Ranjitha Jeurkar
Ranjitha Jeurkar studied journalism in college and went on to a career as a reporter, working in print and broadcast media in her home country of India. She reflects that because of her training, people automatically assumed she would be a good communicator. It was an assumption she bought into, as well. “Here, look,” she told herself. “I have a degree in communications and I’m supposed to be good at this.”
A Trained Communicator, But …
Indeed, her journalistic training made her very good at a “very factual level” of storytelling. She could press a source and drill down into the facts for the sake of a story. But when it came to her own needs, she froze. “I was supposed to be asking the tough questions,” she reflects. “And yet, when I had to ask my boss for a day off … it was so hard for me!”
Her years of training and work in communications, she found, “didn’t teach me much about how to communicate what was within me.” Her training didn’t prepare her to go one step deeper, to ask, “How am I responding to what’s happening the world, and to what’s happening within me as I see what’s happening in the world, or even what’s happening within me in terms of my family, in my relationships, in my life, in my career?”
Thus, it was in a very stressful period of her professional life that she stumbled into Nonviolent Communication.
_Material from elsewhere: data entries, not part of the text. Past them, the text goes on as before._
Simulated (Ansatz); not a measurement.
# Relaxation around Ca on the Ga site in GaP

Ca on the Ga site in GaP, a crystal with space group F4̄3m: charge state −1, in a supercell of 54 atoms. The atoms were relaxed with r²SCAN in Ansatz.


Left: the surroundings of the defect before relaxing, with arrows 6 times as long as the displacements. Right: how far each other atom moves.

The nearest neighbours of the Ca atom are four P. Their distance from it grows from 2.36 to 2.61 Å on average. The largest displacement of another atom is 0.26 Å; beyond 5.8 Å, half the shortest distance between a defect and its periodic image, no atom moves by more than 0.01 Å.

Finding Nonviolent Communication
Ranjitha’s partner came to her one day and said, “There’s a Nonviolent Communication workshop happening in Bangalore. Will you go?”
Her defenses immediately went up. “What are you telling me? I need anger management classes?”
“No,” he said, clarifying that NVC was something he’d been meaning to explore, and he couldn't make it on those days, so he wanted Ranjitha to go and check it out so they could learn together.
“So I went,” she says. “And there was something about Nonviolent Communication that touched me very deeply. I wasn't able to put my finger on what exactly it was.” As she learned about herself through NVC, she realized that she had no idea what to do with her emotions. “Especially emotions like anger,” she recalls now, candidly. “It was a little bit like being on autopilot. I’d be like, ‘Yeah, yeah, everything's fine’, until something blows up.”
Navigating Challenges with NVC
Ranjitha’s challenges didn’t magically disappear after she embraced NVC. In fact, the practice absorbed into her life slowly.
At the time, she reflects, there were limited opportunities for learning NVC in India, with only a handful of certified trainers in the vast country. She discovered an annual convention that assembled Indian trainers and guest trainers from Europe, and she began attending. “And I really enjoyed that sense of community that I experienced there. Something so welcoming, offering space for authenticity without the worry of, Oh, is it okay for me to say something here?”
Life doesn’t stop while you’re learning something new. But gradually, she saw a way through the challenges in her professional life. “I realized that NVC actually gave me the clarity to decide what action I wanted to take in a very challenging situation at work,” she says. “It gave me the language to speak about what was happening, and it also gave me the support of a community that was there for me, with empathy and support. Because in a workplace when you want to speak up against something that's happening, things can get lonely very very quickly.”
NVC, she found, provided her a roadmap to help her navigate so many questions: “What do I do with these experiences that I’m having? How do I stay present to them? How do I actually experience them rather than simply react to them? And what do I do with this? Do I speak up? How do I speak up when I do?”
It was at that point that she “really had a sense of, Wow!” She realized NVC had been empowering her in more ways than she’d been able to see.
“And soon after I thought, Yeah, I want to share this with other people.”
Sharing Through Experience
Ranjitha left her career in media to dedicate herself full time to sharing Nonviolent Communication. She brings forward the empathy derived from her own experiences to create spaces for empowerment — personally and professionally.
Today, as a certified trainer with the Center for Nonviolent Communication, Ranjitha shares NVC with individuals, groups, and organizations. To the work, she brings her learnings from the communications industry, her awareness of mental health, and her experience working with a nonprofit to design workplace mental health programs.